Sen. Scott Beason, the Gardendale Republican who sponsored Alabama’s immigration reform law, is a racist, at least in the eyes of one United States District Court.
Last week, U.S. District Judge Myron Thompson used a motion before his court as a soapbox from which he blasted Beason and his political pal, former state Rep. Benjamin Lewis. Lewis and Beason were supposed to be the star witnesses in last summer’s public corruption trial of gambling magnate Milton McGregor and eight others, but covert recordings made by Beason revealed an ulterior motive for their cooperation. The two men were, in short, racists who were exploiting the Justice Department to kneecap their political opponents, Judge Thompson argued. Further, Thompson said the men’s sentiments were not directed only at Greene County blacks, who Beason referred to as “aborigines,” but were also hurtful to native Americans, as well.
It was, perhaps, the harshest attack I’ve seen a federal judge make against a party who was not a convicted defendant. The judge’s commentary was tangential, but not gratuitous. While the ruling did not mention HB56, the immigration bill was an unseen thread woven between the lines. It was written apart from the immigration debate, but written to be read by the public in that context. Thompson was giving Beason’s opponents another weapon to use against him. Beason’s racism is now a finding of fact by a federal court.
While Thompson’s assessment might be a dissenting opinion in the eyes of Beason’s supporters, around the world, critics are reaching the same conclusion. Perhaps unfairly to Beason, he has become the face of HB56, more so than Mickey Hammon or Robert Bentley. Certainly he’s more recognizable than the majority of Alabama lawmakers who voted for the bill.
The GOP was once the practical party that pinched pennies and believed in small government, but HB56 has made government bigger, not smaller. HB56 is government regulation. Anyone now seeking services from a publicly funded entity must show proof of citizenship. Want a flu shot from the Jefferson County Health Department? You’d better be American. Need a library card in Shelby County? You’d better bring your birth certificate.
Once opposed to government meddling, the GOP is now the papers please party, and Alabama’s license plates (if you can get one) should read, “The Heart-less of Dixie.”
Supposedly, illegal immigrants cost money and don’t pay taxes, so HB56 remedies this problem with a law too expensive for local law enforcement to even take seriously that prohibits illegal immigrants from paying taxes. What did the bills sponsors think car tags were but a tax? Decoration? A way to tell passing motorists which college you went to? Nor are illegal immigrants allowed to pay property taxes on mobile homes.

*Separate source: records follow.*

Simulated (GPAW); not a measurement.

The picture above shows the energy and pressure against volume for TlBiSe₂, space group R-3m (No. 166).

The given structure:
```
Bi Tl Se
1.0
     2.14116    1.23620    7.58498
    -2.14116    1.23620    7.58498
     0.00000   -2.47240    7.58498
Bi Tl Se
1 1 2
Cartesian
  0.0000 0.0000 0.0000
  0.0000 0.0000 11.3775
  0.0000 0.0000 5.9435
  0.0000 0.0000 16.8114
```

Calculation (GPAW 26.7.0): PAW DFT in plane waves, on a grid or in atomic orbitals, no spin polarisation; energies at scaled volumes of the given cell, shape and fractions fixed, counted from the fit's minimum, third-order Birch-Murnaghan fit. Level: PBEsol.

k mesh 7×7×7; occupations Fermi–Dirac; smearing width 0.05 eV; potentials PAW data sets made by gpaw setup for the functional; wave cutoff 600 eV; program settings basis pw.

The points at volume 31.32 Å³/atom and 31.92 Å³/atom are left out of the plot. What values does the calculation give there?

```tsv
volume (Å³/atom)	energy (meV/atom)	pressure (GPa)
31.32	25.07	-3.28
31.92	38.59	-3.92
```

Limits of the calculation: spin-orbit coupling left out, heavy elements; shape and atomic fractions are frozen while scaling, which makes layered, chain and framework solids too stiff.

Apologists for HB56 say it is a reaction to the federal government’s failure to manage illegal immigration. But federal law has failed because our immigration policies are unenforceable, even with Predator drones patrolling the border. American immigration law is a dam against an unstoppable river. Fiscal conservatives should know better than to fight Adam Smith’s invisible hand. Instead, Alabama’s immigration law seeks to remedy an unenforceable federal law with an unenforceable state law.
HB56 is supposed to help lawful citizens find employment, but what jobs? While the argument that Americans are too good or too lazy for hard field work is itself racist (more on that in a moment), Alabama doesn’t just need jobs to fix its unemployment problem. It needs good-paying jobs that inject cash into the state economy. Alabama needs tech jobs, research jobs and high-end manufacturing. “Let them pick tomatoes” isn’t the ticket to prosperity. It’s a path to perpetual poverty. HB56 is supposed to improve employment opportunities, but the message it sends to major businesses is that we’re all a bunch of half-brained, inbred bigots who don’t cotton much to outsiders, whether they be the tired huddled masses or more worldly and wealthy investors.
For the sake of Alabama, Beason and his ilk have to be beaten back and HB56 must be repealed (although the courts seem to be doing as much one piece at a time). But it’s not enough to progressives and liberals to attack the state’s immigration law. Supporting the status quo, which many HB56 opponents are content to do, is not enough.
To begin with, all the talk about what Mexicans can do/should do versus what Americans can do/should do has got to stop. In the media and in casual conversation, I’ve heard the argument: Americans don’t want to do this work. Nobody wants the work because it’s too hard or doesn’t pay enough.
So this is why Latinos, whether legal or illegal, should do it instead? That tack is at least as racist as Judge Thompson found Beason to be. If you’ve made this argument, please repeat after me: Mexicans are not Oompa-Loompas, no matter how tan or short they might be. If Americans think the work is too hard to not lucrative enough, perhaps that’s evidence that it doesn’t pay enough or that many of the farmers and other employers were, in fact, exploiting cheap labor that couldn’t unionize or complain to OSHA.
There is a human rights and pro-labor argument for meaningful and enforceable immigration reform, but to make it work, liberals have to do something they might otherwise retch at the thought of: They must fall in line with George W. Bush.
Between 2005 and 2007, the last statesmen of the United States Congress proposed a series of immigration reform bills, the synthesis of those being the Comprehensive Immigration Reform Act of 2007. Variations on the reform bill would have given a path to citizenship for immigrants already here who had otherwise caused no trouble. It would have broadened the country’s guest worker program. And it would have included the dream act to give illegal immigrant children a path to citizenship, either through college education or service in the military. Finally, it would have increased enforcement along the boarders. It was practical, humane and enforceable. And it was killed by many of the same folks who now support HB56. They poisoned the debate with a single word — amnesty — which in its utterance, wasn’t properly inflected without the kind of seething that sends spittle from the lips. President Bush pushed the bill as hard as he had any other, but without the support of his own party, he shelved the plan.
It’s time to dust off that plan, and opponents of HB56 should make that happen. If Senators Richard Shelby or Jeff Sessions won’t, then Terri Sewell must. If President Bush couldn’t, then President Obama must say, yes, he can. Alabama needs an alternative to HB56 that makes sense. America does, too.